KOLKATA: The long arm of the law in uniform - khaki or white or in a sari, often hits like a sledgehammer.

The policeman in Bollywood films is no longer a machinery for sustaining law and order, for delivering justice and fair play, or for eschewing violence in public and private life. It is no longer a State instrument.

It is a power unto itself.

The comic Sakharam designed to offer comic relief has changed to assume the role one of the most corrupt individuals in official and civic space that instills more fear than moral support to the lay man who approaches the system for action.

Chulbul Pandey of Dabangg (2010) can be marked as the turning point of the cop in uniform in Bollywood.

Dabangg bagged the National Award for the Best Popular film of the year. Chulbul Pandey in all his crude loudness, his stylized performance, his pelvis shaking dance numbers with overtly sexual innuendo, his corrupt ways has turned the celluloid policeman on its head despite the caricaturisation. Pandey is fleshed out as a larger-than-life hero who wears his uniform with his RayBan glasses in great style yet gets wobbly at the knees when he meets the beautiful Rajo.
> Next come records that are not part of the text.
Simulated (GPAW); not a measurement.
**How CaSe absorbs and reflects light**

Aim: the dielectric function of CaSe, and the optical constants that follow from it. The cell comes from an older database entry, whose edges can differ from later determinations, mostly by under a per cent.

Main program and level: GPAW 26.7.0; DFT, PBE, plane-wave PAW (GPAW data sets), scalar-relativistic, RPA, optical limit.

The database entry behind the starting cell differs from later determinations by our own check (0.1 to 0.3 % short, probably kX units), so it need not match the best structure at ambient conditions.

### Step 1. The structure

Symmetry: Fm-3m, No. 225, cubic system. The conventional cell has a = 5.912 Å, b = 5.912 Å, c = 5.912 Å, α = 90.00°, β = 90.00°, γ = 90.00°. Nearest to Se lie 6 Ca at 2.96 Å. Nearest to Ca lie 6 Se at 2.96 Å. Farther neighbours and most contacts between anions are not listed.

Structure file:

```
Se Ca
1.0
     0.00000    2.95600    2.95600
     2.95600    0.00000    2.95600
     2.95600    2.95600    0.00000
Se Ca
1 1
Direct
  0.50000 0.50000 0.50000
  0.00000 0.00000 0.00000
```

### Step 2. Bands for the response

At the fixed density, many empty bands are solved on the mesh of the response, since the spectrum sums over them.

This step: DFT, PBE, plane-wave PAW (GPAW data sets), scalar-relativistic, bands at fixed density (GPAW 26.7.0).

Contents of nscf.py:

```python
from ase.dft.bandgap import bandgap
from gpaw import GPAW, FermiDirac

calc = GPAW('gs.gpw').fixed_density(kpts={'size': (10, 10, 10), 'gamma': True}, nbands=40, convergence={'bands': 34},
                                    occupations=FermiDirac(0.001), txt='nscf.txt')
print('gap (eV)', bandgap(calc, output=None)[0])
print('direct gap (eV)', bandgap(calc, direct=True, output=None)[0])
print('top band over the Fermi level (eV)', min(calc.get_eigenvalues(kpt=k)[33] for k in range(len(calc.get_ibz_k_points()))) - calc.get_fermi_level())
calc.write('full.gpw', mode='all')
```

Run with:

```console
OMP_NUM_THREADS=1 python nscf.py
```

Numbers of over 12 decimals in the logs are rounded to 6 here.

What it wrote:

It is still violence where the policeman hero is both perpetrator and victim. Dabangg was the highest-grossing Bollywood film of 2010. Because it was Salman Khan wearing that uniform, the audience filled the theatres with whistles and cat-calls. They still do.

But Chulbul Pander is mere kindergarten stuff compared with today’s screen policeman in uniform or out of it.

The best example is Drishyam where Tabu plays an IGP. Her uniform is a bit too tight for comfort but attractive for the audience. The woman IGP depicts a gross misuse of administrative powers. She wilfully and consciously surrenders her official duty as IGP to her maternal anxieties, abusing the power the former gives her to gain the object she wishes to. She is shown torturing an entire family of suspects whose guilt in her son’s disappearance has yet to be proved. She commands her juniors to beat up and thrash a little girl and her mother and sister without reprieve. How did the Censor Board pass the film with an “A” certificate?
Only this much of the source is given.